Panel Approves Plan to Change D.C. Council Voting
A House committee approved a bill today that would shorten the window between the opening of a vacancy on the D.C. Council and when a special election can be held to fill it.
The measure, approved by a voice vote of the Oversight and Government Reform Committee, is intended to save the District of Columbia both time and money.
This is the second time Del. Eleanor Holmes Norton (D-D.C.) has pursued such legislation.
In the previous Congress, she introduced a bill that would have changed the waiting time from 114 days to 70 days. It swiftly passed through the House with little controversy but stalled in the Senate when an unnamed lawmaker blocked action. Norton suspects it was a Senator looking to gain political leverage on an unrelated issue.
Few paid much attention at the time, but the political situation in D.C. has made the legislation more urgent.
In January, Ward 5 Councilmember Harry Thomas Jr. resigned after pleading guilty to embezzling more than $350,000 in government money and filing false tax returns.
Had Norton’s bill been enacted last year, a special election for Thomas’ seat to coincide with the April 3 primary election would have been possible.
The expense of opening polling places, setting up the machines and printing ballots for a separate election day on May 15 to vote for Thomas’ replacement will cost the city about $318,000, said D.C. Board of Elections and Ethics spokeswoman Alysoun McLaughlin.
“I do want to point out that this is why we want to make it possible for matters like this not to have to have come to the Congress,” Norton said at today’s markup, alluding to her perennial effort to gain more autonomy for the District of Columbia.
The bill that won approval today, with the support of Chairman Darrell Issa (R-Calif.), ranking member Elijah Cummings (D-Md.) and Mayor Vincent Gray, is different in at least one respect from the legislation the House passed last fall.
The window has been widened to allow for a special election to take place “at least 70 days and not more than 174 days.”

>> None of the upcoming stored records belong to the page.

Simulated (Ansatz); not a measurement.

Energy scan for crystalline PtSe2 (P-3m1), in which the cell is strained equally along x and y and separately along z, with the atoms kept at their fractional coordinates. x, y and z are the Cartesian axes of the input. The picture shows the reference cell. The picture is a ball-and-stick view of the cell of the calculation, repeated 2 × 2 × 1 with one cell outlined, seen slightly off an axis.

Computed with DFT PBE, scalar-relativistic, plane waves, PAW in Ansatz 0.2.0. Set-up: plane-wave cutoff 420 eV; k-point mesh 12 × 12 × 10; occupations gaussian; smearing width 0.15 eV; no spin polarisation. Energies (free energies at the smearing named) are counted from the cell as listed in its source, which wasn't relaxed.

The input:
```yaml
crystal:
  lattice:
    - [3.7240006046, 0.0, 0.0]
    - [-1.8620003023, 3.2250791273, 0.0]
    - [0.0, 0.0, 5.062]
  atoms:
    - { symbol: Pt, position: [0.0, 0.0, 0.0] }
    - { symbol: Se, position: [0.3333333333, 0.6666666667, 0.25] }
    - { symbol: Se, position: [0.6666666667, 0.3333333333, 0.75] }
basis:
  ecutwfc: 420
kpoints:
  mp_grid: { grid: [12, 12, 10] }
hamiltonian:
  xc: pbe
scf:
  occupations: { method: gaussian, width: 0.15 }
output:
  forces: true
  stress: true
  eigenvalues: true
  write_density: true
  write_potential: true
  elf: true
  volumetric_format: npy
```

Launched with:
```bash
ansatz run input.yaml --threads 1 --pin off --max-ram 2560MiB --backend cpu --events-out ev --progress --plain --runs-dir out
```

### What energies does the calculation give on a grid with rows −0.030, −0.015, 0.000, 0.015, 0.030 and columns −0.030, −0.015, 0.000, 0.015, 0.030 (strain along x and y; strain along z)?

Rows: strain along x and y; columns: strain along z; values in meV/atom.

McLaughlin explained to Roll Call that during the past several months, two laws — one federal law relating to federal elections and one local law relating to D.C. elections — were enacted that now require officials to mail ballots to military voters overseas at least 45 days in advance of an election. McLaughlin said 70 days is too short a window in which to prepare for a special election and still meet the new mandates.
The wider window would also allow for easier accommodation of voters with religious obligations and gives the elections board more time to prepare.